Pissing people off

From time to time, if you feel the need to piss someone off for their own good, let me assure you that it’s a perfectly natural thing. If you see someone living their lives without getting pissed off even for few minutes, do them a favour by pissing them off, at least once. Just like eustress people need eupiss for a long healthy life. Besides, it shakes things a little bit which helps people to bring some variety to their monotonous existence. So, if the conventional wisdom has shown you that pissing people off is bad, well, it’s because it’s conventional. Make a note on your todo lists, or your GTD system and make it an items that you could do in less than 2 minutes. Then do it. After all it’s for their own good.

Now, let me show you a very easy method to piss someone off. This works extremely well if the pissee is a tech guy. More specifically a programmer. It’s a well tested and trustworthy method which people used in mailing lists from time to time to start holy wars. This method is most successful if the pissee uses a big stupid language and actually LIKE it. All you have to do is utter “my language is better than you one” phrase in a slightly offensive tone and throw an example on their face. It’s that simple. Lemme give you one example.

Artificial examples on blogs sucks. So let me take some code which I was playing with today and explain.

I was writing some Ruby code this afternoon with WSF/Ruby. In order to talk to an SSL endpoint you need to supply the CA cert to the client as an option. Rampart expects you give the cert with the certificate delimiters removed (first and the last line of a certificate). WSF/Perl will read the certificate for you and do the right thing when you pass the filename. But not WSF/Ruby (note to self: make this part of the lib).

client = WSClient.new( 
  { "to" => "/your/end/point",
    "ca_cert" => "cert content as a string" }, logfile )

The beauty of the language you’re using spring up in situations like this. Without further ado, here’s the one liner to get the cert content as a string with certificate delimiters removed,

File.open('server.cert').readlines[1..-2].join.gsub(/\n/, '')

You got to appreciate the beauty of the above line. Although I’m quite fond of it I prefer the Python version over it. Here’s one way to do it,

"".join([line.strip() for line in open("server.cert")][1:-2])
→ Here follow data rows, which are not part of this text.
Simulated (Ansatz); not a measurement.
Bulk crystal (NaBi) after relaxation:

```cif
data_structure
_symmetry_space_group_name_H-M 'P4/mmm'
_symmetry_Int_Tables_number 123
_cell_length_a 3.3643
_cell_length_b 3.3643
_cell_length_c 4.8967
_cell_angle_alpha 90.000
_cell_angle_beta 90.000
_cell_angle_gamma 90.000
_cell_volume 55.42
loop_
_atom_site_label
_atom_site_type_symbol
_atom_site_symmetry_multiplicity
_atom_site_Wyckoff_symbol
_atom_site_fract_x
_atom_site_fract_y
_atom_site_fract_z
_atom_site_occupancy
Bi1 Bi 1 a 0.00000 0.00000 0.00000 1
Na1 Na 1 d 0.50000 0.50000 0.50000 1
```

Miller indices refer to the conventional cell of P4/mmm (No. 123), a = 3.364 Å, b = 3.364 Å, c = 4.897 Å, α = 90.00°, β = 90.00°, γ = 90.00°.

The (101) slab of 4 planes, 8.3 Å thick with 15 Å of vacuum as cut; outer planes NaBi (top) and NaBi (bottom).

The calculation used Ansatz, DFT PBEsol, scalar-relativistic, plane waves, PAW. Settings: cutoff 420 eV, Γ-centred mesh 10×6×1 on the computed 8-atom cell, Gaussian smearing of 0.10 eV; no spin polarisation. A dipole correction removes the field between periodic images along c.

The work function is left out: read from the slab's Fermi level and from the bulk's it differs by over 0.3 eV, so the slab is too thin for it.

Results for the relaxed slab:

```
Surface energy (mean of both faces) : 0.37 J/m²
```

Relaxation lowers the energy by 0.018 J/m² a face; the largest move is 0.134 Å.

Yes, the list comprehension beats it all. It’s simple and elegant. Most importantly beautiful and pleasing to look at. My first exposure to list comprehension has been via Erlang. Purely due to the fact that I started reading about it before Python.

Anyhoo, all you have to do now is find someone who uses a big stupid language and throw an example like above to their face and tell them to beat it. See if they can write it more elegantly using their language. The beauty of the trick is that there’s no way in this world that’s gonna happen. So, you’ve already won. One word of caution though. When taking an example take something slightly more complex than a single function call. Like opening a file. In both Ruby and Python it’s one function call. DON’T take this type of examples. Why? Because there’s a very high probability that the other person, yes, the one who’s using a big stupid language, will get so angry and beat you up. You don’t want this. So, avoid at all costs.

There you go. Do some good to the world by pissing off few people with this technique. It’s good for your karma too. Happy pissing!

Update: Ok, I admit that I got a bit carried away with that example which made it artificial, hence sucked. When you write an SSL client using WSF/Ruby you only have to give the filename of the certificate, none of the certificate delimiter removal plus newline removal is necessary. But, I’ll keep the examples to keep the central theme in alignment. BTW, here’s the correct SSL client example with WSF/Ruby,

client = WSClient.new(
  { "to" =>  "/your/end/point",
    "ca_cert" => "server.cert" }, logfile )

Update 2: Before it gets a bit out of hand, let me reiterate if it was not evident from the first reading. This whole thing was meant to be a joke. Don’t take it too seriously, have a laugh and return to you editors, grow some sense of humour for chrissake. Oh, one more thing, I’m no Erlang wiz. I’m just started to grok the Erlang landscape.